India can make world’s cheapest nuclear reactors, Department of Atomic Energy chief says
MUMBAI: Now, India can build cheaper nuclear reactors, than even South Korea. Talking to TOI on the eve of his retirement, Dr Srikumar Banerjee, secretary in the Department of Atomic Energy (DAE), said India can now manufacture nuclear reactors at $1,700 per unit. Come May, Banerjee will make way for Ratan Sinha, currently director of Bhabha Atomic Research Centre (BARC), who will take over as secretary, DAE.
"We are now the world's most economical manufacturer of nuclear reactors. Our cost per unit, of $1,700 (for a 700mw reactor) is substantially less than our nearest competitors. The average international cost is now between $2,500 and $3,000 (for a 1,000mw reactor). South Korea demonstrated its ability to build nuclear reactors for less when it wrested a massive reactor deal for the UAE from French giant, Areva, a couple of years ago.
With the protests in Kudankulam piping down, Banerjee said DAE was waiting for a couple of clearances from the Atomic Energy Regulatory Board (AERB) to start Kudankulam-1.
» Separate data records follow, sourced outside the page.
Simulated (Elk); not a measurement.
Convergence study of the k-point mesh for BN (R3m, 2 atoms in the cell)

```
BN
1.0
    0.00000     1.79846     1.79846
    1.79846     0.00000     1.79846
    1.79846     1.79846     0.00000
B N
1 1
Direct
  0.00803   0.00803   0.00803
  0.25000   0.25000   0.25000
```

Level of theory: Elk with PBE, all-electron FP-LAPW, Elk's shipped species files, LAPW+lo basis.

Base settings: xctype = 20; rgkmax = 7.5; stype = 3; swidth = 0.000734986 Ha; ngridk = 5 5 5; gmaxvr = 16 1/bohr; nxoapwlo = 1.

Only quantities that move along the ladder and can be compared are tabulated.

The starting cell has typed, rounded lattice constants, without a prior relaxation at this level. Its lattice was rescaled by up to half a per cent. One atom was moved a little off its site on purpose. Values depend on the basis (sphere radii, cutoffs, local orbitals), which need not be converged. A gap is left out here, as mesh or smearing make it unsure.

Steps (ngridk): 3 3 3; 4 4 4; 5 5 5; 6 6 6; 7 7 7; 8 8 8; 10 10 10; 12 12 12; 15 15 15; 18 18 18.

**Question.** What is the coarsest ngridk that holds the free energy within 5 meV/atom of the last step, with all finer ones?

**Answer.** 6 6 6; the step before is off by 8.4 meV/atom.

The AERB will have to conduct a robotic inspection of the pressure vessel in the Kudankulam plant. This is done after what they call the "hot run", which is a kind of a rehearsal but without nuclear fuel. "After this, they open the cap of the pressure vessel to do a robotic inspection. Only after clearing this inspection are we allowed to put in nuclear fuel," said Banerjee.
The DAE chief said he was looking at Kudankulam going "critical" by mid-June. "The approach to criticality should happen around that time," he said. "That will be exciting." Six months down the line, Banerjee said the DAE hopes to commission the second Kudankulam plant as well.
Indian companies manufacturing components and systems for nuclear reactors, Banerjee said, can now do the same work for much less cost. For instance, he said, L&T, which supplies many critical components for the Indian nuclear and defence sectors, can make the large reactor vessel in their new Hazira plant. This is something of an achievement because it's traditionally been the preserve of Japanese engineering expertise.
Banerjee was clear that the despite Fukushima, countries like India will have a high demand for nuclear energy. "In the months after Fukushima, we have received expressions of interest from Haryana, Rajasthan and Madhya Pradesh to set up nuclear power plants. We will do all of them," asserted a confident DAE chief.